10 October 2014 APFF Roundtable Q. 21, 2014-0538091C6 F - 2014 APFF Roundtable, Q. 21 - Impact of the Descarries Case -- summary under Subsection 245(4)

What is the CRA position on Descarries? After noting that the case was not appealed because in the result it was favourable and it was only an informal procedure case, CRA then summarized the facts, stating that the Oka shareholders engaged in "three avoidance transactions" (TaxInterpretations translation) for appropriating the surplus of Oka which, in December 2004, had already "liquidated around 93% of its business assets... and was in the course of liquidating the remainder of its assets:"
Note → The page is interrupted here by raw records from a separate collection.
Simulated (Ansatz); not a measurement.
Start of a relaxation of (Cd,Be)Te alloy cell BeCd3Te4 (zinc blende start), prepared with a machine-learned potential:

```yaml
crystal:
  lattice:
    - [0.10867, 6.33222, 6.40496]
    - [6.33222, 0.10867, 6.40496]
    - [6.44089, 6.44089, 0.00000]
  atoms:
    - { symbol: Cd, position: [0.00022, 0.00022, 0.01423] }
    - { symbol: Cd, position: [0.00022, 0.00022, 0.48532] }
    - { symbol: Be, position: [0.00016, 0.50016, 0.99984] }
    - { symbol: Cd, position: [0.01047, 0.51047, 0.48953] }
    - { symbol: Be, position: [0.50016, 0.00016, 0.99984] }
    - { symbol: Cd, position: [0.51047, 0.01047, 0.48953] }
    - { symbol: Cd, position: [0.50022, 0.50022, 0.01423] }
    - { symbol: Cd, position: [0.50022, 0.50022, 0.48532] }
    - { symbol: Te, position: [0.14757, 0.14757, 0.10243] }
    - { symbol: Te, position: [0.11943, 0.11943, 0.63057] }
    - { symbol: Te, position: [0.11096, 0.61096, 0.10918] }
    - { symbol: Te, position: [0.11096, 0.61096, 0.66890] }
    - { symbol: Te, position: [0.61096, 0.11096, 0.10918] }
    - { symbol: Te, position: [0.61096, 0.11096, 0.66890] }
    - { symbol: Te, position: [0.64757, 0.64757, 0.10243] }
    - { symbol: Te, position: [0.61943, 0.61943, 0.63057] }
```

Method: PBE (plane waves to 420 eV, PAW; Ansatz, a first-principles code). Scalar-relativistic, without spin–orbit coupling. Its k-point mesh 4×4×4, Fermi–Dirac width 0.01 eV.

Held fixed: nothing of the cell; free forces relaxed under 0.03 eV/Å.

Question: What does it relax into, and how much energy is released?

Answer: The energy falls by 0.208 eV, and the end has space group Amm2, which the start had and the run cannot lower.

First, on March 1, 2005, there was an internal rollover of their shares in the capital stock of Oka in order to crystallize in the adjusted cost base ("ACB") of new shares, the excess of the fair market value ("FMV") of the transferred shares over their ACB, thereby realizing a capital gain in respect of which the capital gains deduction in section 110.6 was not claimed.

The second transaction, effected on March 15, 2005, was to roll those new shares in the capital stock of Oka to a new corporation (9149-7321 Quebec Inc., hereafter « Quebec Inc. ») in exchange for shares of two classes in the capital of Quebec Inc.: the first class of shares having a low PUC and an ACB equal to their FMV (the "1971 FMV Shares") and the second class of shares having a high PUC (which was the purpose of the second transaction) and a high ACB equal to their FMV (the "Stripping Shares").

The third transaction was to redeem for cash on March 29, 2005 all of the Stripping Shares, and part of the 1971 FMV Shares, so as to generate a capital loss sufficient to eliminate the capital gain generated in the first transaction.

The CRA continues of the view that ITA subsection 84(2) should have applied in this case especially by reason of …MacDonald… . Furthermore, the CRA is concerned by the approach adopted by the TCC respecting the analysis of the avoidance transactions for purposes of the application of ITA subsection 245(2).

After describing how the decision failed to recognize the broad scope of s. 84(2), CRA discussed its concerns respecting the GAAR analysis:

The Tax Court in its analysis of abuse of the provisions of the ITA as a whole for purposes of determining whether the avoidance transactions were abusive in this case, had limited its analysis to two provisions: subsection 84(2) and section 84.1…as being the sole anti-avoidance provisions applicable to surplus stripping,

…One should also…take into account…[ss. 82(1)(b). 121, 84(1) to (4) and 15(1)] which support a tax policy whose purpose is to tax exclusively in the form of dividends direct payments of corporate surplus to shareholders… . These provisions reflect…a clear and unambiguous tax policy…called the integration rules, which also is supported by a wide range of provisions (among others, section 84.1 as well as subsections 84(2), 246(1) and 245(2), taking into account former subsection 247(1) and particularly the related explanatory notes of the Department of Finance) whose purpose is to prevent individual shareholders from indirectly accessing the surplus of a corporation otherwise than as a dividend. In short, in a situation such as in the Descarries case, the three avoidance transactions are…an abuse of the Integration Rules. …

We also are concerned by the specificity of the principle proposed by the TCC to the effect that in carrying out the three avoidance operations, subsection 84.1(1) could be utilized to distribute surplus of a corporation in the form of a capital gain to the extent that that the capital gain was not reduced y a capital loss which was sustained from the disposition of shares whose ACB is derived from the FMV of those shares on Valuation Day… . [This ] analysis…effectively modifies the nature of the "tax benefit," which consisted in a reduction of tax resulting from a transformation of part of a deemed dividend under subsection 84(2) into a capital gain. …

CRA will seek a decision of the Federal Court of Appeal or the Supreme Court of Canada:

…confirming the broad scope of subsection 84(2) recently established….in… MacDonald …and, also, whether or not there is a specific scheme under the Act for taxing any direct distribution of surplus of a Canadian corporation as taxable dividends in the hands of individual shareholders; as well as a specific scheme under the Act against indirect surplus stripping.